Here we demonstrate a novel vector spectrum analyzer (VSA) that is capable of characterizing passive devices and active laser sources in one setup. Such a dual-mode VSA can measure loss, phase response and dispersion properties of passive devices. It also can coherently map a broadband laser spectrum into the RF domain. The VSA features a bandwidth of 55.1 THz (1260 to 1640 nm), frequency resolution of 471 kHz, and dynamic range of 56 dB. Meanwhile, our fiber-based VSA is compact and robust. It requires neither high-speed modulators and photodetectors, nor any active feedback control. Finally, we successfully employ our VSA for applications including characterization of integrated dispersive waveguides, mapping frequency comb spectra, and coherent light detection and ranging (LiDAR). Our VSA presents an innovative approach for device analysis and laser spectroscopy, and can play a critical role in future photonic systems and applications for sensing, communication, imaging, and quantum information processing.
Figure 1.Principle and architecture of the vector spectrum analyzer (VSA). a. The principle of our VSA is based on a chirping CW laser that is sent to and transmits through a device under test (DUT). The DUT can be either a passive device or a broadband laser source. The transmission spectrum of the chirping laser through the DUT is a time-domain trace. For passive devices, this trace carries the information of the DUT’s loss, phase and dispersion over the chirp bandwidth. For active laser sources, the chirping laser beats progressively with different frequency components of the optical spectrum, thus analyzing the beat signal in the RF domain allows extraction of the spectral information. In short, the chirping laser coherently maps the DUT’s frequency-domain response into the time domain. Critical to this frequency-time mapping is precise and accurate calibration of the instantaneous laser frequency during chirping. This requires to refer the chirping laser to a “frequency ruler”. b. Experimental setup. The frequency-calibration unit here is a phase-stable fiber cavity of 55.58 MHz FSR. The chirping laser unit can be a single laser, or multiple lasers that are bandwidth-cascaded together. The latter allows the extension of the full spectral bandwidth by seamless stitching of individual laser traces into one trace. PD, photodetector. OSC, oscilloscope.

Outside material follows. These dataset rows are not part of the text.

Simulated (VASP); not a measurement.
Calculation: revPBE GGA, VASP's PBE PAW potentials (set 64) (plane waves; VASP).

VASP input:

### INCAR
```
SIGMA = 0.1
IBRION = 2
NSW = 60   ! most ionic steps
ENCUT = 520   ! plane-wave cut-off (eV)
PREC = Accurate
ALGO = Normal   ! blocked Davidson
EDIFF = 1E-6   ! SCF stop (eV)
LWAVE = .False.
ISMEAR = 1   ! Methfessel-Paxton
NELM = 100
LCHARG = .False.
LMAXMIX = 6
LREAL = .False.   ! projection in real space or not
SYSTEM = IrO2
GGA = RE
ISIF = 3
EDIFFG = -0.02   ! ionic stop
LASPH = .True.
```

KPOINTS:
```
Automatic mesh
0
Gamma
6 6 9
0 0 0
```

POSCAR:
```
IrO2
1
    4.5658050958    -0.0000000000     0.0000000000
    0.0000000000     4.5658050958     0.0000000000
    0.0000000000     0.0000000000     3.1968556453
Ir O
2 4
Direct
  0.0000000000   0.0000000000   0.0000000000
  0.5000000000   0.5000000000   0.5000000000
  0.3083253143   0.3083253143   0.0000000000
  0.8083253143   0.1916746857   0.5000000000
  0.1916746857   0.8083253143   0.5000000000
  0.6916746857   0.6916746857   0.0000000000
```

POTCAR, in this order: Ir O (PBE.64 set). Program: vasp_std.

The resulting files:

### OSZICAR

The principle of our VSA is illustrated in Fig. 1a. A continuous-wave (CW), widely chirping laser is sent to and transmits through a device under test (DUT) that can be either a passive device or a laser source. During laser chirping, for passive devices, the frequency-dependent linear transfer function (LTF) containing the DUT’s loss and phase information is photodetected and recorded. For laser sources, the chirping laser beats progressively with different frequency components of the optical spectrum, and the beatnote signal is digitally recorded in the RF domain using a narrow-band-pass filter. In both cases, the VSA outputs a time-domain trace, with each data point corresponding to the DUT’s instantaneous response at a particular frequency during laser chirping. In short, the chirping laser coherently maps the DUT’s frequency-domain response into the time domain. Since the laser cannot chirp perfectly linearly, critical to this frequency-time mapping is precise and accurate calibration of the instantaneous laser frequency at any given time. This requires to refer the chirping laser to a calibrated “frequency ruler”.
Following this principle, we construct the setup as shown in Fig. 1b. A widely tunable, mode-hop-free, external-cavity diode laser (ECDL, Santec TSL) is used as the chirping laser. Cascading multiple ECDLs covering different spectral ranges allows the extension of full spectral bandwidth, which is 1260 to 1640 nm (55.1 THz) in our VSA with three ECDLs.
The ECDL’s CW output is split into two branches. One branch is sent to the DUT and the other is sent to a frequency-calibration unit. Such frequency calibration involves relative- (i.e. the frequency change relative to the starting laser frequency) and absolute-frequency- calibration (i.e. accurately measured starting laser frequency), The absolute-frequency calibration is performed by referring to a built-in wavelength meter with an accuracy of 200 MHz.